While at the beginning of the deal, the Council of Canadians had some hope that NAFTA could be improved, the latest developments point to a deal that would once again entrench corporate power.
“In spite of Canada saying this will be the most worker and environmentally friendly deal ever, the same corporate interests that triggered NAFTA 1.0 are the real power behind NAFTA 2.0,” says Maude Barlow, Honorary Chairperson of the Council of Canadians. “Canada’s mining corporations, for example, with their horrible human rights and environmental practices in other communities are at the table ensuring that regulations are harmonized on their behalf.”
According to the New York Times, there will be no language to support the commitments of the Paris Climate Agreement.
Case in point: Chapter 11. This week will be pivotal for Chapter 11. Canada is defending this discredited dispute resolution system, which enables multinational companies to sue governments over changes in public policy that get in the way of profits. Canada, the most sued party in NAFTA faces $2.6 billion in outstanding cases.

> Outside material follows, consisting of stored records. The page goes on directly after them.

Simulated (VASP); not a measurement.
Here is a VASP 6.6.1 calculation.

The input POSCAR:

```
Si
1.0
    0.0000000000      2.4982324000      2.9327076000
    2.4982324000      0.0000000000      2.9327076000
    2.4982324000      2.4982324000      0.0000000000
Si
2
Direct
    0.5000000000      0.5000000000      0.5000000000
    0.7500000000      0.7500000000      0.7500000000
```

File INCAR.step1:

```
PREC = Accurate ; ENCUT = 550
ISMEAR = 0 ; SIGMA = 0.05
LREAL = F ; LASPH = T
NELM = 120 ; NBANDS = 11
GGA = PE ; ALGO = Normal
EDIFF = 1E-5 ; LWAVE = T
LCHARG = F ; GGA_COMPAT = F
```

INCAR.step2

“It is curious why Canada is fighting so hard to keep Chapter 11, when the U.S. is asking to get rid of it. Especially when Canada has suffered so badly from it,” says Barlow. “If anything is emblematic of corporate power, it is Chapter 11. But already, the corporate energy and mining interests are campaigning to enshrine it, as they did with the deal between Canada and Mexico.”
In addition to corporate Canada’s demands, the new demands and ultimatums from the U.S. also have a similar pattern, giving more rights to U.S.-based big business.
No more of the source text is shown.